So I spent all evening yesterday and a chunk of this morning tracking down an anomaly...
It's this FPGA thing, again. Got a fair bunch of dedicated logic, for the real real-time functions (time scales down to 3.33ns), plus a supervisory MCU (AVR architecture), all synthesized in the FPGA.
There's a mildly contorted area of the dedicated logic that generates four status bits, indicating that various timing constraints have been violated. Those bits inhibit certain outputs, and are also readable by the MCU, in a special-purpose status register.

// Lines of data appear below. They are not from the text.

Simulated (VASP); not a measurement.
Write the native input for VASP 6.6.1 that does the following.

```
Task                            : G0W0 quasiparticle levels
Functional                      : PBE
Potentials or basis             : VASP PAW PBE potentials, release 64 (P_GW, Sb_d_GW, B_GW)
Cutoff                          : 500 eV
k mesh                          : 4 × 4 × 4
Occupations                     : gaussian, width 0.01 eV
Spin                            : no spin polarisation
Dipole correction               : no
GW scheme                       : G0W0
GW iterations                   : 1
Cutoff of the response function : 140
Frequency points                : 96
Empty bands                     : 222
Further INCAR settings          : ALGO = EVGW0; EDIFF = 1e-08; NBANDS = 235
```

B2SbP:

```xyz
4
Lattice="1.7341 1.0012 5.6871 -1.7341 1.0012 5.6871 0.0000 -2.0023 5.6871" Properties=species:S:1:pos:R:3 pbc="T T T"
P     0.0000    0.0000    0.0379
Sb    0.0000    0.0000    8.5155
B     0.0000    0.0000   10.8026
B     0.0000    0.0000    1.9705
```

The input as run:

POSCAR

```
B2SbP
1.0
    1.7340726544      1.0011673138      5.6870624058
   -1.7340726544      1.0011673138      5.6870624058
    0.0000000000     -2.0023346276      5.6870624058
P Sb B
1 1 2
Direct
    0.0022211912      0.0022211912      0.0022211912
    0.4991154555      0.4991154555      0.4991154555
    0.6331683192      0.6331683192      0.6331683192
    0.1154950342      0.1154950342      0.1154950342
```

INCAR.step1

Well, yesterday I made the MCU-readable versions of those bits latching, with auto-clear after an MCU read of the register. This involved some rather untidy clock-domain crossings, and resulted in a pair of reported timing violations, which I examined closely and decided it was safe to ignore.
In general terms, the MCU generates a "clear" pulse lasting one bus cycle (50ns) after reading the register. The high-speed subsystem generates a "clear now" pulse lasting one internal clock cycle (3.33ns) based on a synchronized version of the MCU's clear pulse going from LOW to HIGH. For each bit, I have something like:
if (status) begin mcu_status <= 1; end else if (clear_now) begin mcu_status <= 0; end
And yet: from the MCU's perspective, none of the status bits ever go HIGH. They're stuck LOW, permanently. (Initially, this made sense, as I'd used the MCU's read, directly, as the CLEAR signal, but I soon fixed that.)
This morning, I routed first the CLEAR signal, then CLEAR and three of the four status bits, to FPGA pins connected to test points. And ya know what?
Right. The status bit got set when it should, and cleared on CLEAR, and the MCU could suddenly see it.
I'd demonstrated to the logic that it was in fact correct, and now it was working.
For my next amazing illusion, I removed those signals from the test points, put it back exactly the way it had been yesterday evening (modulo some new comments), and... you guessed it. Works like a charm.
I hate anthropomorphic firmware, that doubts itself and needs to have its correctness demonstrated to it before it'll work.
In other news: As I was typing this, a message arrived from OSH Park. The boards I ordered last Thursday just shipped. That company is looking less like a hobby resource and more like a serious-work resource all the time.